"Andre Vieira (lists)" <andre.simoesdiasvie...@arm.com> writes:
> Hi,
>
> Addressed all of your comments bar the pred ops one.
>
> Is this OK?
>
>
> gcc/ChangeLog:
>
>          * config/aarch64/aarch64.cc (aarch64_vector_costs): Define 
> determine_suggested_unroll_factor and m_nosve_pattern.
>          (determine_suggested_unroll_factor): New function.
>          (aarch64_vector_costs::add_stmt_cost): Check for a qualifying 
> pattern
>          to set m_nosve_pattern.
>          (aarch64_vector_costs::finish_costs): Use 
> determine_suggested_unroll_factor.
>          * config/aarch64/aarch64.opt (aarch64-vect-unroll-limit): New.
>
> On 16/03/2022 18:01, Richard Sandiford wrote:
>> "Andre Vieira (lists)" <andre.simoesdiasvie...@arm.com> writes:
>>> Hi,
>>>
>>> This patch implements the costing function
>>> determine_suggested_unroll_factor for aarch64.
>>> It determines the unrolling factor by dividing the number of X
>>> operations we can do per cycle by the number of X operations in the loop
>>> body, taking this information from the vec_ops analysis during vector
>>> costing and the available issue_info information.

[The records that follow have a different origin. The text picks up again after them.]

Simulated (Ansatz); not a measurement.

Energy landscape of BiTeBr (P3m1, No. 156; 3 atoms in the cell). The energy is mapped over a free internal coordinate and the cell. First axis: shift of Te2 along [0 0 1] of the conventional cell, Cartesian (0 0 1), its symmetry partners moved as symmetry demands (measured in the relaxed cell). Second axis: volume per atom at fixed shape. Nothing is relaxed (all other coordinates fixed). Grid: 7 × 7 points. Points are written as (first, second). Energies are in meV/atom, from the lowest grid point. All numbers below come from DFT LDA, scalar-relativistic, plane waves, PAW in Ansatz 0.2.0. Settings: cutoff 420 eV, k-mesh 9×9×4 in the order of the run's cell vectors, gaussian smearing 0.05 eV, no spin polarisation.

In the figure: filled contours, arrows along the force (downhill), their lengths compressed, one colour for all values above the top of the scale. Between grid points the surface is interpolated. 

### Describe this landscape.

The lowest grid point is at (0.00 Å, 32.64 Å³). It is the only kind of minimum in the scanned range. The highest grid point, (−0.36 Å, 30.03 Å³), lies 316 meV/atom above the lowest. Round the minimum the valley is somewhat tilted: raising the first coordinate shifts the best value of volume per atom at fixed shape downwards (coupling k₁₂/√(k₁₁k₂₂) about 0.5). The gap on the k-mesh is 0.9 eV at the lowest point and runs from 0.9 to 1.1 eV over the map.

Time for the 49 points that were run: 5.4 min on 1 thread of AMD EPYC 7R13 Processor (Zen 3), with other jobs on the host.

>>> We multiply the dividend by a potential reduction_latency, to improve
>>> our pipeline utilization if we are stalled waiting on a particular
>>> reduction operation.
>>>
>>> Right now we also have a work around for vectorization choices where the
>>> main loop uses a NEON mode and predication is available, such that if
>>> the main loop makes use of a NEON pattern that is not directly supported
>>> by SVE we do not unroll, as that might cause performance regressions in
>>> cases where we would enter the original main loop's VF. As an example if
>>> you have a loop where you could use AVG_CEIL with a V8HI mode, you would
>>> originally get 8x NEON using AVG_CEIL followed by a 8x SVE predicated
>>> epilogue, using other instructions. Whereas with the unrolling you would
>>> end up with 16x AVG_CEIL NEON + 8x SVE predicated loop, thus skipping
>>> the original 8x NEON. In the future, we could handle this differently,
>>> by either using a different costing model for epilogues, or potentially
>>> vectorizing more than one single epilogue.
>>>
>>> gcc/ChangeLog:
>>>
>>>           * config/aarch64/aarch64.cc (aarch64_vector_costs): Define
>>> determine_suggested_unroll_factor.
>>>           (determine_suggested_unroll_factor): New function.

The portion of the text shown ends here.